Cuyahoga County Prosecutor Timothy McGinty announces the indictments in a news conference. (Nick Castele / ideastream) Cleveland police union president Jeffrey Follmer talks about the case with reporters in March 2014. (Nick Castele) A 2012 Bureau of Criminal Investigation photo of the car, obtained through a records request.(Attorney General's office) Officer Brelo talks with investigators, flanked by an attorney and union officials. (Image from Attorney General video) Images of Malissa Williams and Timothy Russell appear on a placard carried by protesters of the shooting. (Nick Castele)

On the night of Nov. 29 of that year, Timothy Russell and his passenger, Malissa Williams, led dozens of police on a chase that lasted more than 20 minutes. Officers claimed they’d been fired on.

The chase ended in a middle school parking lot in East Cleveland. Police say Russell drove his car at them, prompting 13 officers to fire 137 rounds, killing him and Williams.

Now, after a year and a half and many investigations, Cuyahoga County Prosecutor Timothy McGinty says one of those 13 officers—Michael Brelo—faces two counts of voluntary manslaughter. McGinty says as Russell’s car came to a halt, most officers stopped shooting.

“Then Officer Brelo started shooting again and fired at least 15 shots, including fatal shots, downward through the windshield into the victims at close range as he stood on the hood of Mr. Russell’s car,” McGinty said at a press conference announcing the indictment.

Brelo has claimed he actually crawled on top of a police cruiser to fire from above—and then only remembers standing by Russell’s driver’s side door after the shooting ended.

Brelo is a Marine veteran who served in Iraq in 2005. In footage obtained from the Attorney General’s office of an emotional interview with investigators , Brelo said he’d never even fired his weapon overseas.

“I’ve never been so afraid in my life,” Brelo told investigators in December 2012. “And I just couldn’t understand why the suspects were moving still shooting at us.”

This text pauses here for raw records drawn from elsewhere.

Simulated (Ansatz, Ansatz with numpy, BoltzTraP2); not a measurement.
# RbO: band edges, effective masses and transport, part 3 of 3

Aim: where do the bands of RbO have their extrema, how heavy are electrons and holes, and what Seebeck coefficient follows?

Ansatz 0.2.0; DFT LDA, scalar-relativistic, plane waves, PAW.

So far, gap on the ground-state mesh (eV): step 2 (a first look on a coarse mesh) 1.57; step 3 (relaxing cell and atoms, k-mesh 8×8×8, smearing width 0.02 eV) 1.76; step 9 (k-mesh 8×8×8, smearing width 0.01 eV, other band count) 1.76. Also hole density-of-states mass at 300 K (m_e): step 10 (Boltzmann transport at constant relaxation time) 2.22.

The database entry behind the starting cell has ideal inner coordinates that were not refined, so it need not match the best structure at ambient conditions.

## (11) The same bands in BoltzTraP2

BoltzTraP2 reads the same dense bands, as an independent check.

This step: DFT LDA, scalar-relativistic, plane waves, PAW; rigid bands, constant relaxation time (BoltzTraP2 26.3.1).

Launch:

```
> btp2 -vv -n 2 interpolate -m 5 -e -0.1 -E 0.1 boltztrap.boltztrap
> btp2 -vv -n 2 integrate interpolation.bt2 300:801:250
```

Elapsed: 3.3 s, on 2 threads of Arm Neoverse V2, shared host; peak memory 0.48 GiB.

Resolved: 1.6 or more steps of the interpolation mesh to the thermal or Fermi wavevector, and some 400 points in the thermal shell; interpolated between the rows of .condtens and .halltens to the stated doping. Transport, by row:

Investigators found Brelo fired 49 shots the night of the chase.

Despite the initial belief that Russell or Williams may have fired at police, investigators have never found a gun. The state attorney general says police were caught in their own crossfire.

Case Western Reserve University law professor Michael Benza says the severity of the manslaughter charges is significant.

“It is unusual for prosecutors to indict their own police officers for felonies in these types of cases,” Benza said.

Beyond Brelo’s indictment, five police supervisors also face charges of dereliction of duty. The city fired one of those supervisors last year, and disciplined others. The city also disciplined dozens of officers involved in the chase but not charged.

But the officers have their defenders. Patrick D’Angelo, the attorney for the police patrolmen’s union, says Brelo and the others made the right call in the moment.

“You must put yourselves in the shoes of the police officer where he has to react in a very dangerous setting with rapidly unfolding events,” D’Angelo said at a news conference after the indictment was announced. “I will represent to you that the way Mr. McGinty presented what happened on Nov. 29 is a fairy tale.”

Attorneys for Russell’s and Williams’ families say this is the beginning of the response from the justice system their clients have been waiting for. The families have also sued police and the city of Cleveland in federal court.

“We feel there is an opportunity for justice to be served,” read a statement from Williams family released to media Friday. “Now is the time for us to join and have positive dialogue about solutions. We need to figure out how the police department can work better with the community and not against them.”

Paul Cristallo, an attorney representing the Russell family, expressed similar sentiments.

“They want the people responsible for this tragedy—they want them held accountable,” Cristallo said in a phone interview. “We took another step today.”

Cleveland Mayor Frank Jackson said in a news conference that the city will begin administrative hearings for the 12 officers who opened fire and were not charged. Jackson called the shooting a tragedy for the city.

“It’s a tragedy for the people who lost their lives and the family,” Jackson said. “It’s a tragedy in regards to those police officers who were involved and their families. And it’s an overall tragedy for the community at large.”

Police Chief Calvin Williams said Brelo will be suspended without pay, and the indicted supervisors will be placed on restricted duty, while the criminal case plays out.

Cleveland State University urban studies professor Ronnie Dunn says it’s hard to discuss this case without also looking at race. Russell and Williams were black. Of the 13 officers who opened fire, 12 are white and one is Hispanic.

“We would do ourselves a disservice if we weren’t honest and looked at it candidly and just acknowledged race is a factor in this city,” Dunn said.

The police union says this has nothing to do with race. And as for the allegations in the indictment, the facts may trickle out in court in what could be a long proceeding.